The markets began the week with a high level of volatility. In addition to the Federal Reserve officials' insistence on raising interest rates as much as necessary to end inflation, the turmoil in the British market following the announcement by the Government of a plan to increase spending alongside a tax cut has influenced the general risk sentiment of the markets.

Following the surprising announcement of the new UK government, the UK 10-year bond experienced its largest yield increase in history, of around 40 basis points. The British bond collapsed due to a fiscal plan that, according to investors, jeopardized the United Kingdom's financial stability, especially given the economy's slow growth and rising interest rates.

The British Pound fell to 1.0350 against the dollar, a level not seen since 1985, prompting the Bank of England to issue a statement, implying to the market that it might intervene to stop this movement. In the end, nothing happened in this regard. Still, the Bank of England is expected to raise interest rates by 100 basis points at its next meeting in November, without ruling out direct market intervention if pound volatility returns.

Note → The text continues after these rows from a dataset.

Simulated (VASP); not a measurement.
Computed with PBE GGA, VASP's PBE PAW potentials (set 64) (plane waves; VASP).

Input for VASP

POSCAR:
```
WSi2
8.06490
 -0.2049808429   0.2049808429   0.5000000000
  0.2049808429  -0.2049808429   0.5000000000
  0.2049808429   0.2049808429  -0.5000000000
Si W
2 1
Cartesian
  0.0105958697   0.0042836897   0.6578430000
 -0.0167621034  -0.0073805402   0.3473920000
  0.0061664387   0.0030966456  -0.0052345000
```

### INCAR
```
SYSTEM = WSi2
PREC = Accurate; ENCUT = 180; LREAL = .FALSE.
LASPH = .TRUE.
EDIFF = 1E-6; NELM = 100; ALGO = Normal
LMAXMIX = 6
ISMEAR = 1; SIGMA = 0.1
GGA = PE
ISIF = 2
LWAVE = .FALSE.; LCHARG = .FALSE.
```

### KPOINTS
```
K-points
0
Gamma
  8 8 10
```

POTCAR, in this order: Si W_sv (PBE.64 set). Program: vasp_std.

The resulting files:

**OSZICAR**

In short, the market is experiencing volatility, which some central bank officials do not hesitate to label as dysfunctional in both the fixed income and currency markets. 

Regardless of the events in the United Kingdom, which are still concerning and may have an impact on global markets, a large part of the imbalances stem from the excessive strength of the US dollar due to the Federal Reserve's aggressive monetary policy. 

US treasury bonds are still selling strongly, and the 10-year bond is already approaching 4%. 

US new home sales and consumer confidence figures were released yesterday, both of which were positive and better than expected, weighing on stock indices. These days, good economic data is considered bad news for markets as it reinforces the Federal Reserve's determination to raise interest rates aggressively. 

Only a shift in the tone of central banks could alleviate market tensions, which could be aided by lower inflation figures, such as the one released this Friday, or an increase in the unemployment rate. Although it is possible that the economy will show serious signs of slowing, this is not the case at the moment, at least in the United States.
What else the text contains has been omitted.